Public works director: Council members "don't understand how government works"; City Hall should buy up and tear down central city neighborhoods
COLUMBIA, 10/21/10 (Beat Byte) -- It's been a jaw-dropping, loose-lipped few weeks for Columbia City public works director John Glascock, if recent accounts are to be believed.
Glascock reportedly told his staff that at least three Columbia City Council members were incompetent with regard to government affairs, then repeatedly condemned an entire neighborhood to the scrap heap of a city wrecking ball. His latter comments sparked ire at a neighborhood association meeting Tuesday night.
During heated city budget debates last month, Glascock allegedly urged public works employees to spend their entire budgets lest they lose the money next year. To make his point, he reportedly disparaged City Council members during an employee meeting.

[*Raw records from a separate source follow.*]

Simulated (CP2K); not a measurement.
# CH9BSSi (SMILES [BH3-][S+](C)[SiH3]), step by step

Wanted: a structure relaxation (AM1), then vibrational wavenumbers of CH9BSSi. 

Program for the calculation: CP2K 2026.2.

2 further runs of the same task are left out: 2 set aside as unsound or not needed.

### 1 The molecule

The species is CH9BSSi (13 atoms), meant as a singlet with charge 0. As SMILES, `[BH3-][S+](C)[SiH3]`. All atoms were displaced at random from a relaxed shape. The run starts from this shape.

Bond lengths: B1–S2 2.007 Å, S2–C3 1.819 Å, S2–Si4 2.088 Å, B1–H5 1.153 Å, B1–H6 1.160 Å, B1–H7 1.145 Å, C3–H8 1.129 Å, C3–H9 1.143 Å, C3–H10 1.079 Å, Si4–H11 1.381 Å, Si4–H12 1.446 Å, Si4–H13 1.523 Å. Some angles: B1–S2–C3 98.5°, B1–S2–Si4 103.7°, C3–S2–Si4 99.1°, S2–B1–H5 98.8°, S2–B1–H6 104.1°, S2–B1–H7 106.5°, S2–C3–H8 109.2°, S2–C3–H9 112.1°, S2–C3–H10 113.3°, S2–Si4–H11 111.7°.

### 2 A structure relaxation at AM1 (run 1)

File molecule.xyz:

"Mr. Glascock said the three business people on the Council did not understand how government works, and if we did not spend all of the money in our budget, they may use the money for something else and decrease our budget," a city employee explained. "We have been instructed by Mr. Glascock to spend 100% of our budget this fiscal year. Funds are even being transferred from one budgeted account to another to accomplish this. The concern is that if the budgeted money in a specific account is not spent, it will be reduced next fiscal year to what was spent."
Apparently city staffers are taking Glascock at his word. "Lately, the arrival of the UPS truck at the Grissum building is just like Christmas," the employee explained. "Many purchases have been for big ticket items that were not specifically budgeted. As a matter of policy, these should all be reported to Council."
Neighborhood wrecking ball?
In other reported episodes, Glascock has told city employees, neighbors, and a retired MU professor involved in stormwater policies that rather than repair serious, longstanding sewer, stormwater, and flooding problems in North Central Columbia residential areas, City Hall should instead buy the homes and tear them down.
The remarks sparked angry concern at Tuesday night's North Central Columbia Neighborhood Association (NCCNA) meeting, during which board members voted to publicly condemn Glascock's flippancy in a letter for the Columbia City Council's meeting this Monday.
The letter asks Council members to "direct city staff to exercise caution in telling concerned neighbors that the solution to the inadequate sanitary sewer and stormwater conditions throughout the city is for the city to buy their homes. Those statements trigger memories of an ugly past that Columbia experienced in the mid 1960s, when redevelopment of 'blighted' areas caused a rift in our downtown neighborhoods that continues to this day."
During "urban redevelopment" just four decades ago, City Hall, the Federal government, and a cadre of good ol' boys engineered a massive, eminent domain-driven land grab that decimated black business owners and black residents across hundreds of central Columbia acres. Poor drainage and inadequate sewer lines were among the many excuses used to label the areas "blighted."
Glascock's comments, the NCCNA letter explains, "seem geared towards intimidating good citizens from coming forward with their concerns, rather than addressing the problems we collectively face and finding solutions."